With the hypothesis that we can improve media literacy through some intervention program, we can also use the confidence interval to test this hypothesis. If the lower bound of the confidence interval is higher than 5.5, we can conclude that the intervention program works.

4.5.1 Estimation in addidion to NHST

Following up on a report commissioned by the American Psychological Association APA (Wilkinson, 1999), the 6^th edition of the Publication Manual of the American Psychological Association recommends reporting and interpreting confidence intervals in addition to null hypothesis significance testing.

Estimation is becoming more important: Assessing the precision of our statements about the population rather than just rejecting or not rejecting our hypothesis about the population. This is an important step forward and it is easy to accomplish with your statistical software.
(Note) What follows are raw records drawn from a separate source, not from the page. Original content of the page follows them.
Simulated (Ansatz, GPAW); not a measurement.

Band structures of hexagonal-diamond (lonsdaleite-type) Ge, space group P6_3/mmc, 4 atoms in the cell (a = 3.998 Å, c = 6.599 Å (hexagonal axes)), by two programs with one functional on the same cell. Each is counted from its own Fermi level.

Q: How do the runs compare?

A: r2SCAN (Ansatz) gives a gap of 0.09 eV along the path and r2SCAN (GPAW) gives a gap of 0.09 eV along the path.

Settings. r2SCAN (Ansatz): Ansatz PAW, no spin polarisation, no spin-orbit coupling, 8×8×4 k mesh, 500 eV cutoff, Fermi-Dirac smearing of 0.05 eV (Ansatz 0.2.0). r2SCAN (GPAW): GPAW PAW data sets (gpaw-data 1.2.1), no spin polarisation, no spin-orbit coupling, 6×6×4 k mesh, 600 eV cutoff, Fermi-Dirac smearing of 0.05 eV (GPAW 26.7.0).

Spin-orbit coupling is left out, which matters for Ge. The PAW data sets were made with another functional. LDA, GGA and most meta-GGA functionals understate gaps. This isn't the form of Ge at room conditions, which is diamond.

Figure 4.19: What is the most sensible interpretation of the results represented by the confidence interval for the regression coefficient, which estimates brand awareness from campaign exposure?

Figure 4.19 shows six confidence intervals for a population value, for instance, the effect of exposure to advertisements on brand awareness, and the sample result as point estimate (dot). The horizontal axis is labeled by the size of the effect: the difference between the effect in the sample and the absence of an effect according to the null hypothesis.

A confidence interval shows us whether or not our null hypothesis must be rejected. The rule is simple: If the value of the null hypothesis is within the confidence interval, the null hypothesis must not be rejected. By the way, note that a confidence interval allows us to test a null hypothesis other than the nil (Section 3.5.1). If we hypothesize that the effect of exposure on brand awareness is 0.1, we reject this null hypothesis if the confidence interval of the regression coefficient does not include 0.1. SPSS usually tests nil hypotheses, this can be adjusted for some tests, but not all. Though it is almost always possible to visualize the confidence interval in graphs created in SPSS.

Confidence intervals allow us to draw a more nuanced conclusion. A confidence interval displays our uncertainty about the result. If the confidence interval is wide, we are quite uncertain about the true population value. If a wide confidence interval includes the null hypothesis, but the value specified in the null hypothesis is located near one of its boundaries (e.g., Confidence Interval D in Figure 4.19), we do not reject the null hypothesis. However, it still is plausible that the population value is substantially different from the hypothesized value.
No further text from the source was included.